A stable GDP growth of around 6.5 pct. in China on the surface seems reasonable, but everyone knows that China is in a storm – or at least an American storm. China’s government is known for speeding-up investments in infrastructure if economic growth should show signs of weakness. This is of course an option available at any time, but the Chinese government is very focused on reducing the debt mountain in China. I expect that the latter hurdle weighs more for the government, though it also leads me to challenge the market expectation of 6.6 pct. GDP growth.
Each country in the world has its imbalances, which also applies to China. On the other hand, I do not regard China as having more challenges than most countries. The debt load is one of China’s imbalances which I consider as one of China’s worst economic challenges like many others in the financial markets also seem to do. The most important thing however, is that China’s government also assess the problem as very serious and will work towards getting the debt reduced.
Chinese government debt has increased from 30 pct. of GDP in 2012 to 52 pct. in 2017, which isn’t a concern, but it is the corporate debt everybody fears. Overall, the private sector’s debt has jumped from 140 pct. of GDP in 2012 to 190 pct. in 2017. The debt among private households has risen during the period, so it now amounts to approximately 50 pct. of GDP, though this does in no way cause a concern either. I regard it as a natural development when a new consumer economy is arising.
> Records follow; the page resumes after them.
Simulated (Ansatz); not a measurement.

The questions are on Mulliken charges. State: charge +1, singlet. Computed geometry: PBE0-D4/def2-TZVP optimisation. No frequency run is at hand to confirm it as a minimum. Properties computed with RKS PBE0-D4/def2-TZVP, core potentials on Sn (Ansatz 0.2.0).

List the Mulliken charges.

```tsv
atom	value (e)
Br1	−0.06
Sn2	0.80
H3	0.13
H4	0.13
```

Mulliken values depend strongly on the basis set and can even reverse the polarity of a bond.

Corporate debt is where the government wants a reduction, which in fact means consolidation and lower leverage in corporate balances. This will generate a slowdown in GDP growth, however, it is uncertain how fast the development happens.
This negative impulse for China’s economy comes at an unfortunate time due to the trade war with the United States. However, it is my view that Beijing considers the debt reduction to be so important, that it is ready to accept the negative impact that this may have on GDP growth, regardless of the trade war.
As a counterweight, the government is implementing a large tax reform this year. This applies to both corporations and households where the tax cuts for the first group have been completed, but for household taxpayers, the income tax reductions will have effect from 1st October this year and the 1st January 2019. The new tax reform has been long under way, but undoubtedly the trade war has speeded up the work. It’s an official hope that increased domestic private consumption can counterweight the effect from the trade war.
The Chinese government has outspokenly urged the Chinese to consume more given the extra money that tax the cuts provide, and that is with good reason.
As graphic one shows, the growth rate in retail sales has decreased since April. In my company, we currently spend extra time on this dive in the Chinese private consumption. We think it is uncertain whether there is a real slowdown in consumption or just a shift due to higher food prices and that some consumers are starting to buy products of higher quality. But we also look at the phenomenon of increased household borrowing, as mentioned earlier, compared to the retail sales growth that is under pressure. These are some of the reasons why I argue that there is a current uncertainty on the direction of private consumption.
I am really excited about whether the tax cuts can move private consumption- so much that it results in a noticeable GDP growth. There is no doubt that the tax reform increases the disposable household income, but the leaping point is whether it is converted into consumption or savings.
If China’s economy should maintain high growth rates in the future, private consumption is deemed to expand and play a more dominant role in GDP growth. There is no doubt that this is the direction, but I am also observant of the speed of the development.
This development fits with my long-term expectation that China’s economy is changing significantly towards a domestic-driven economy. It is no secret that China’s government has this objective because the political leadership is constantly trying to reduce dependence on exports.
In my view, it is uncertain how quickly further private consumption can be pushed, but I am doubtful that it will have a significant effect in the coming fourth quarter. As minimum, the improved consumption conditions must be visible when the Chinese New Year’s is celebrated in the first quarter of 2019. It is the very large annual consumer-spending feast where the tax cuts must fuel the party.
I expect the U.S. trade war against China to show an effect in the second half of this year, where some Chinese companies will notice the negative effect of import duties. Combined with the previously described official ambition to lower the debt mountain, my most likely scenario is that during the next six months, the economic headwind will be stronger than the possible tailwind from increased private consumption. Therefore, I argue that the coming six-month period compromises a growing risk, and that the annual GDP growth is moving faster towards six pct. than the financial markets expect (graphic two).
Bad news from China always gets bigger headlines than good news, so a faster decrease in the annual growth rate will definitely get attention. Right now, my assessment is that too much fear is priced in the Chinese stock market, and therefore a 15 pct. gain before year end is very likely. Should the GDP growth prove to be moving towards six pct. within the next six months, then equity investors will not be comfortable when the Chinese New Year is over – but that is entirely up to Chinese consumers.